Aspect-based Sentiment Analysis — Everything You Wanted to Know!

9 min readFeb 26, 2020

Have you wondered how text-based ‘opinionated’ user-generated content are on the surge? This trend of hot-button topics on anything from politics to climate change can be seen on almost everything. Be it online forums or social networking platforms, or the News networks on television; opinion polls on hot trending topics is the new fad.

All thanks to Sentiment Analysis (also known as opinion mining).

What is Sentiment Analysis — Application, Benefits, and Limitations

Sentiment Analysis is a computational study or technique to distinguish positive and negative opinions from textual data programmatically. Many cutting-edge technologies like Natural Language Processing (NLP), Machine Learning (ML), Text Processing, and Deep Learning (DL) are being used nowadays to automate sentiment analysis. It allows to score within a quantified range — the positive, negative or neutral sentiment from a piece of text, with less human effort.

Sentiment analysis may be applied in multiple areas such as customer feedback, movie or product reviews, and political comments. Large enterprises perform sentiment analysis to analyze public opinion, conduct market research, monitor brand, product reputation, and understand customer experiences.

Various products often provide integration of sentiment analysis APIs/ plugins for customer experience management, social media monitoring, or workforce analysis, in order to deliver useful insights to their customers.

Just Sentiment Analysis is not Enough…

While sentiment analysis can help identify the sentiment behind an opinion or statement, there might be several aspects that have triggered the identified sentiment. And, that is a real challenge for the computer program. For instance, when analyzing reviews, it is easier to comprehend positive reviews than negative ones. Also, it requires determining the intended ‘aspect’ of the review that has generated a negative opinion.

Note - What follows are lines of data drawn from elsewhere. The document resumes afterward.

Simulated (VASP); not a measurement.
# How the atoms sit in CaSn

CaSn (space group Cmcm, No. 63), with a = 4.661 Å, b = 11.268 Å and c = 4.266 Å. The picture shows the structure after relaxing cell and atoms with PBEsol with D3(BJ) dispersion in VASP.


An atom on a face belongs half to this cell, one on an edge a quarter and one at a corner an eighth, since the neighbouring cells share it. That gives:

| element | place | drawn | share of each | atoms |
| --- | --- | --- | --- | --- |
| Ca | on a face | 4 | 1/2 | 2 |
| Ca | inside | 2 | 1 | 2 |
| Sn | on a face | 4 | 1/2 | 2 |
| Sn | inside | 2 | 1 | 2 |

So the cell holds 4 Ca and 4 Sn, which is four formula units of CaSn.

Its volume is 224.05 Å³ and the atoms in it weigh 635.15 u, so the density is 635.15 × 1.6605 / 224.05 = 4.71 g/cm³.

It is possible that the customer in a restaurant/ hotel has given a completely negative review just because of the rude behaviour of one of the staff members but liked the food quality. In such a case, the negative feedback for the staff of the hotel outweighs positive feedback related to food. This is where Aspect Based Sentiment Analysis saves the day.

Decoding Aspect Based Sentiment Analysis

Aspect Based Sentiment Analysis (ABSA) is a technique that takes into consideration the terms related to the aspects and identifies the sentiment associated with each aspect. ABSA model requires aspect categories and its corresponding aspect terms to extract sentiment for each aspect from the text corpus. One can create a domain-specific model for a specific implementation; however, general language models can also be used.

Typical ABSA requires labeled data containing aspect terms and aspect categories for each statement along with its sentiment score. However, it can be solved using the unsupervised approach without having labeled data and a list of aspect terms. For example, what was the overall experience of customers with the hotel staff, food variety, price, taste, and location?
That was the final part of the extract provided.